If the author of these lines were some kind of director of some kind of “center” or “institute” of his own, one of the foremost areas of his work would be documenting and accounting for the government’s arduous activities, supposedly for our benefit. Well, for example, “filling the state coffers.” Everyone knows that without a budget we simply cannot manage, and that it must be filled with benefits for us, so that it can then be distributed to those who cannot extract this benefit from us by any other means.
The latest innovation in this matter is a bill that will allow the tax authorities to oversee appraisers. This is being done because various clever folks appraise, for example, apartments and cars when registering a purchase or sale, say, at 100 hryvnias, and then pay the state a negligible tax on this negligible sum, thereby not filling the coffers and greatly offending the state. Now the tax authority will receive the right to virtually independently appraise how much the property you intend to exchange for money is worth in reality. Personally, I do not understand why this entirely logical practice should not be immediately extended to all exchange transactions carried out by our citizens.
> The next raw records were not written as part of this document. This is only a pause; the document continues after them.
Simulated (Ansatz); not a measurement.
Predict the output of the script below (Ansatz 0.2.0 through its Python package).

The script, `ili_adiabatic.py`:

From the point of view of economics, buying-selling an apartment differs in no way from buying-selling cherries. Therefore, the tax authority is simply obligated to indicate to each seller the true price, taking into account, of course, his costs, scrupulously calculated by competent economists. This will make it possible to create an all-Ukrainian database of true prices, calculated and approved by the State Tax Administration. As a result, this will greatly facilitate the life of our business, since it will immediately be clear at what price it should sell so that the tax authority is satisfied. Moreover, it will finally become possible to immediately tie prices to the sum necessary for filling the budget. That is, smart people will think about how much money the state needs to satisfy the ever-growing needs of the Ukrainian people, name the required sum, and the tax authority will calculate what the prices should be and announce them to us at the beginning of the year. And we will know in advance what to sell things for in order to fill the budget with our benefit so that it can then be distributed. Very convenient.
Here you are laughing, but in reality Ukrainians fully agree with me and think exactly this way. If you listen to them, or read what they write in blogs and forums, the only problem is that the wrong people are engaged in filling the budget. If only the right people were in charge—everything would be different and would work as it should.
But here’s what’s interesting. Various other information, which I would also document in my institute, says, for example, that the same Ukrainians, concerned about filling the budget, for some reason withdraw their money from banks. They withdraw both hryvnias and, what is especially nasty, they withdraw dollars. Banks are already doing this and that, offering various enticing perks, beating drums and leading folk dances, but no—the Ukrainian doesn’t want them, he doesn’t trust them. And this despite the fact that the same Ukrainian will on a forum foam at the mouth arguing for the necessity of making “money work” (that is, letting it sit in a bank account) and that “population funds need to be attracted.” And it’s not only the ordinary Ukrainian withdrawing his pitiful hryvnias, but legal entities have also taken to withdrawing money, and this is already completely irrational behavior.
When a Ukrainian withdraws hryvnias, it means he wants to keep it for himself. It means that he prefers to somehow handle his problems on his own and not bother the state with his existence. And, of course, it means that such a Ukrainian has no intention of filling the budget. In economics, this is called “going into the shadow.”
At the same time, the same people will lament and grieve on forums about shadowization, dollarization, and corruption.
And you know what? I still think that what people do is “correct,” not what they say while doing it. The correct actions of Ukrainians have been saving them from their correct words for 20 years now. It’s frightening to think what would happen if Ukrainians did what they say.
P.S. In the same “Kontrakty” there is material citing research data that consumers in Europe are reducing consumption and beginning to save more. This is absolutely healthy and rational behavior. It is very characteristic that mainstream Keynesianism, with which most governmental and non-governmental experts and journalists are armed, considers such behavior incorrect, and all these people are busy looking for how to deceive citizens and force them to do what the citizens themselves do not want to do.